The Stanford University Libraries are thrilled to announce the registration of a trademark for Sinopia, an open-source technology that enables library professionals from around the world to create and share linked data descriptions on one central platform. The descriptions created with Sinopia will enhance search results from individual library catalogs as data from external sources is included.
All records in a library catalog hold descriptive information known as “metadata” that helps to identify and categorize each item, making library resources easier to find. For example, a single query in SearchWorks, the Libraries’ online catalog, will yield all materials pertaining to American biochemist and Stanford University professor Paul Berg – his papers in Special Collections, an oral history, interviews, photographs, research articles, books about him, video recordings, conference papers, symposium posters, and more – an amazing 1,079 results. Library catalogs have always provided access to a wealth of resources through the metadata descriptions they create and provide.
Linking data in descriptions within the Libraries’ collections to information available on the open web can transform library search experiences. Following the same example, Paul Berg won the Nobel Prize in Chemistry in 1980 alongside Walter Gilbert and Frederick Sanger yet a library patron would need to search elsewhere for this information. Side-by-side with catalog search results, users could be presented with co-author graphs, an academic tree, and citation statistics powered by Scholia. With linked open data descriptions for library resources created in Sinopia and held at Stanford University Libraries, it is possible to establish relationships between Stanford collections and data available on the open web.
Linked open data can be leveraged further outside of the library catalog in innovative ways to support research and new digital services. Projects like Know Systemic Racism utilized linked open data to create a knowledge graph that gathers and shares data illustrating how interconnected systems of racism work against the Black community in the State of California. The GND Explorer tool visualizes relationships between entities in the German authority file, a dataset that helps consistently identify people, organizations, resources, and subjects.
Developed since 2019 in collaboration with Cornell University, Harvard University, the Library of Congress, the School of Library and Information Science at the University of Iowa, and the Program for Cooperative Cataloging, Sinopia is a first step toward a full-fledged linked data production environment. Sinopia currently supports over 2,700 users from 48 different countries and 55 institutions. For libraries who are now able to use Sinopia, the software is a free, hands-on way to learn linked data best practices in a shared cataloging environment. Accordingly, it is named for the reddish-brown pigment commonly used by artists for the underdrawings of paintings and frescoes.
Feedback from Sinopia’s user community guides its development, with forward-thinking librarians and technologists eager to leverage Artificial Intelligence (AI) and Large Language Models to complement Sinopia’s existing functionality. Some potential uses of AI technologies include detecting duplicate descriptions, automatically generating new descriptions based on existing data, title page scans or photographs, and supporting prompt design for chat-based workflows and user interfaces. Black@Stanford is a prototype question-and-answer application that contains oral history transcripts from Black Stanford students and faculty. It provides answers to questions posed by users through a chat interface, and serves as an example of how AI can be used to surface library collections in novel ways.

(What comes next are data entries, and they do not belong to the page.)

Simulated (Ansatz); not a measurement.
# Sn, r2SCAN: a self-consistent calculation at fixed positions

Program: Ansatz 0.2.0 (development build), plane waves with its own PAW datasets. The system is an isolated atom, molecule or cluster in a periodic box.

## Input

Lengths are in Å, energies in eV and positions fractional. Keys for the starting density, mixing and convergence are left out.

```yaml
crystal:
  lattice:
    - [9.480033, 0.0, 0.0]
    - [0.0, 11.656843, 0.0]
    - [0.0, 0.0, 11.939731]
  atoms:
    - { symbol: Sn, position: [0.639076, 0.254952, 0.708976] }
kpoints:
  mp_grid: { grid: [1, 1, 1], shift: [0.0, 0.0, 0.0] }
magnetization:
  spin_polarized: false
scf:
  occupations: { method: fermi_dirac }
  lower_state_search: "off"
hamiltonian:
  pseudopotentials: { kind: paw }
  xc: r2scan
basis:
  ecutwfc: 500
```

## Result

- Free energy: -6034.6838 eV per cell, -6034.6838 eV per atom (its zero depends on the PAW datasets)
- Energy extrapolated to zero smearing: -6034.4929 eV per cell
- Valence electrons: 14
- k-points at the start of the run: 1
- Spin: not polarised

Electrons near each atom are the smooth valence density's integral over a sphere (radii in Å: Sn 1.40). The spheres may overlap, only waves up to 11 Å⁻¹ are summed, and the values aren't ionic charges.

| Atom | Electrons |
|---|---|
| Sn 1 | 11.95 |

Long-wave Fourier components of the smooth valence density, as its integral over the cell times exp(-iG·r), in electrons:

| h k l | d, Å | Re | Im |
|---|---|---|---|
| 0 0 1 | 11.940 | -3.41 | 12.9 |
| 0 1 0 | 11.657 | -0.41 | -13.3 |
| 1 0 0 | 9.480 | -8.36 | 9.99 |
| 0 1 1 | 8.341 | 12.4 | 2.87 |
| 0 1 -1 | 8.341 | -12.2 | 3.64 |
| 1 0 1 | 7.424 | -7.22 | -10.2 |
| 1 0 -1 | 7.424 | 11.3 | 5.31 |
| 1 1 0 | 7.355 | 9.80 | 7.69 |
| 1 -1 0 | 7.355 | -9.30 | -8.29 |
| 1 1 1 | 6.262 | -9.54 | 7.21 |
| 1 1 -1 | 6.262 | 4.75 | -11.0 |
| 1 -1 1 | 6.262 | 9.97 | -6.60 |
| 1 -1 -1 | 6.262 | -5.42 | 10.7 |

As collections quickly grow in size and scope, the Stanford University Libraries are part of a larger trend to improve search and discovery experiences for library users. Harvard Library and Yale Library are also investigating ways to save researchers time by strengthening their library catalogs to extend beyond keyword search to infer meaning and relationships from a search request. Linked open data makes these inferences more reliable, and enables emerging tools to aggregate data from across datasets to highlight previously hidden relationships between sources.